将一个字符串复制到另一个

Question

When the below piece of the code is run it is giving some kind of seg fault and program is crashing. So initially temp = "abcdef" and finally temp3 should also contain "abcdef"

My intention is to copy the content of "temp" into
 "temp3".Please suggest where I am doing wrong.

void fun (char * input , char **input1) {

size_t size = strlen(input);
*input1 = (char **) malloc(sizeof(char) * (size+1));
memcpy(*input1 , input , size);
}

int main(){

char * temp = "abcdef";
char * temp3;

fun(temp , temp3);
printf("%s",temp3);

return 0;
}

Answer 1

For starters the second argument of the function

void fun (char * input , char **input1) {

has the type char ** while you are passing an expression of the type char * .

char * temp3;

fun(temp , temp3);

So already the program has undefined behavior. You need to call the function like

fun(temp , &temp3);

Within the function you have to write at least the following

size_t size = strlen(input) + 1;
*input1 = malloc(sizeof(char) * size);
memcpy( *input1 , input , size);

That is you need to count the terminating zero character '\0' of the source string.

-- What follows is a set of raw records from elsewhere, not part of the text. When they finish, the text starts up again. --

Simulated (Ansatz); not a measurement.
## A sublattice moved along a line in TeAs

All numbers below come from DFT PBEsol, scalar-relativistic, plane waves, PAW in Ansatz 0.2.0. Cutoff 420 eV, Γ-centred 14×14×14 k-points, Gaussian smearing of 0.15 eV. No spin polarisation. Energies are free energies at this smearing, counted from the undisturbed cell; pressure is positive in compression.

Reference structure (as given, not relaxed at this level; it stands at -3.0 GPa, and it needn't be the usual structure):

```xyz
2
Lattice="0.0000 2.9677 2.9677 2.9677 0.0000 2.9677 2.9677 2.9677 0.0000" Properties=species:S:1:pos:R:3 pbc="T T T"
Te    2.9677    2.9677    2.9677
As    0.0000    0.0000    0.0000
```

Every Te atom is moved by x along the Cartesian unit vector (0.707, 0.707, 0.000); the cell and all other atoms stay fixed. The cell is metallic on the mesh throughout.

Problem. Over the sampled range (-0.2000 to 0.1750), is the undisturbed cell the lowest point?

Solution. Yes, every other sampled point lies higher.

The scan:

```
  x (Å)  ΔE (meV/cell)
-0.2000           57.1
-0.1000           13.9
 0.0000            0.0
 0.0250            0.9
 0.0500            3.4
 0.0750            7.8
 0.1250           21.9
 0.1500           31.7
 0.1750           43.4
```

And the first parameter of the function should have the qualifier const

void fun ( const char * input , char **input1);

In the end of the program you should free the allocated memory in the function

free( temp3 );

It would be more safer to check whether the memory was allocated successfully. For example

void fun( const char * input , char **input1 )
{
    size_t size = strlen(input) + 1;
    *input1 = malloc(sizeof(char) * size);

    if ( *input1 ) memcpy( *input1 , input , size);
}

and in main you could write

fun(temp , &temp3);
if ( temp3 ) puts( temp3 );

free( temp3 );